Official course description:

Full info last published 30/06-20
Course info
Language:
English
ECTS points:
15.0
Course code:
KSADSOA1KU
Participants max:
10
Offered to guest students:
no
Offered to exchange students:
-
Offered as a single subject:
no
Programme
Level:
MSc. Master
Programme:
MSc in Computer Science
Staff
Course manager
Assistant Professor
Teacher
Associate Professor, Head of study programme
Teacher
Associate Professor
Teacher
Associate Professor
Course semester
Semester
Efterår 2020
Start
24 August 2020
End
31 January 2021
Exam
Exam type
ordinær
Internal/External
ekstern censur
Grade Scale
7-trinsskala
Exam Language
GB
Abstract

This course focuses on interactive and automated software analysis. It covers a wide range of skills required to develop tools that automatically analyse software (such as “Coverity” and Facebook’s “Infer code analysis tool) to using tools where you interactively prove correctness of programs (used by e.g. Microsoft, Intel, Google, and Amazon).

Description

This course is the final course for the Software Analysis specialisation. It gets students as close as possible to the current research in the field.

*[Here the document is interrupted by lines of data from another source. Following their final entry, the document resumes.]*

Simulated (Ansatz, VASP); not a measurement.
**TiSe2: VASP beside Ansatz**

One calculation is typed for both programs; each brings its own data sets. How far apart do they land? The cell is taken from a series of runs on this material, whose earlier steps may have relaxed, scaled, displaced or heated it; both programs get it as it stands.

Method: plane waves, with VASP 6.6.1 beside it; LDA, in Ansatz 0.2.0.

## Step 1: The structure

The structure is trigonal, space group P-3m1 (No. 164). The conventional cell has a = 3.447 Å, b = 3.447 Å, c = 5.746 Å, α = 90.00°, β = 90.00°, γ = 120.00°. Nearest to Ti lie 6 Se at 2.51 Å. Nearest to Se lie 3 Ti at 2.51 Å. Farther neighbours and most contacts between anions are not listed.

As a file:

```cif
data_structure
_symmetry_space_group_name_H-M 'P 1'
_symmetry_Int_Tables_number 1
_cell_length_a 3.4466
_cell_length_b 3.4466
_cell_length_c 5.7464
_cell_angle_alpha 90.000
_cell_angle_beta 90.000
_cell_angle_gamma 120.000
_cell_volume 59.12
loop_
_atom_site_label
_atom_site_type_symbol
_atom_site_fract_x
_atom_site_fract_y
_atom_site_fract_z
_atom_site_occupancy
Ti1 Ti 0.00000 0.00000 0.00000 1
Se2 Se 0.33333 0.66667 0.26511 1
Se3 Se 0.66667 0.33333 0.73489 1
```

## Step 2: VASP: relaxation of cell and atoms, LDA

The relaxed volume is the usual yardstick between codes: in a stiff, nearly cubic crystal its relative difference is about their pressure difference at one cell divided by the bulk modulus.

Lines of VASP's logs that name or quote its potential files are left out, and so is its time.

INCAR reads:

We focus heavily on practical design and implementation. For the automated parts we will implement tools for automatic verification. This includes tools for analysing control flow and being able to detect bugs like possible null-pointer dereferencing or eliminating dead code. We will show how to do this in a scalable and modular way. For the interactive parts we will use and be aided by the interactive proof assistant Coq — nearly all proofs we do in this course will be aided by Coq which in effect means that all of your calculations will be checked for you, greatly reducing the risk of human error (it’s also incredibly addictive). These types of tools are used in industry and has, for instance, been used to prove the correctness of an optimising C-compiler and an SeL4 micro kernel.

Formal prerequisites
  • Experience with developing software;
  • Frustration with software developed by you or by other people; and
  • Curiosity on how to use software analyzers to make today's software more reliable
Intended learning outcomes

After the course, the student should be able to:

  • Describe formally the meaning of a wide range of programming constructs
  • Reason About semantic descriptions of programming languages
  • Prove simple properties (structural induction)
  • Analyze programs (program analysis)
  • Discuss possibilities and limitations of automated static analysis
  • Characterise some recent developments in programming languages and verification technology
Learning activities

We turn this course into a PC 2.0 course.  The outline for PC2.0 structure are: 
The teacher (in agreement with Head of Programme) choose another format for the teaching such as lectures, workshops or seminars, which is aligned with the intended learning outcome and the student population.
Learning activities of the PC 2.0 course form per definition also includes a written assignment with supervision.
The exam form for a PC 2.0 course is either C or D.
For this course the exam form remains D.

Please read more about the learning activities in the course room in LearnIT.


Mandatory activities
Ten individual weekly assignments. A student must pass eight of them. * If a student fails an assignment he/she will have one chance to submit in again the following week with the same deadline as the next assignment. If a student fails that assignment as well there will be no more opportunities submit in that particular assignment. * In order to be eligible for a second attempt the student must have made a serious attempt to submit the original assignment. Missing or incomplete assignments are not considered serious attempts. Later submissions are allowed only under very special circumstances. * There will be a mandatory lecture where the projects are presented in front of the class. Exemptions can be given in very special circumstances, but otherwise attendance and participation is mandatory.

The student will receive the grade NA (not approved) at the ordinary exam, if the mandatory activities are not approved and the student will use an exam attempt.

Course literature

The course literature is published in the course page in LearnIT.

Student Activity Budget
Estimated distribution of learning activities for the typical student
  • Preparation for lectures and exercises: 15%
  • Lectures: 20%
  • Exercises: 20%
  • Assignments: 25%
  • Project work, supervision included: 10%
  • Other: 10%
Ordinary exam
Exam type:
D: Submission of written work with following oral, External (7-point scale)
Exam variation:
D2G: Submission for groups with following oral exam supplemented by the submission. Shared responsibility for the report.
Exam submission description:
Project submission: Report + code.
The oral exam consist of a 5 minutes group presentation followed by a 25 minutes individual oral exam of each group member.
Group submission:
Group
  • Maximum 3 students per group.
Exam duration per student for the oral exam:
30 minutes
Group exam form:
Mixed exam 2 : Joint student presentation followed by an individual dialogue. The group makes their presentations together and afterwards the students participate in the dialogue individually while the rest of the group is outside the room.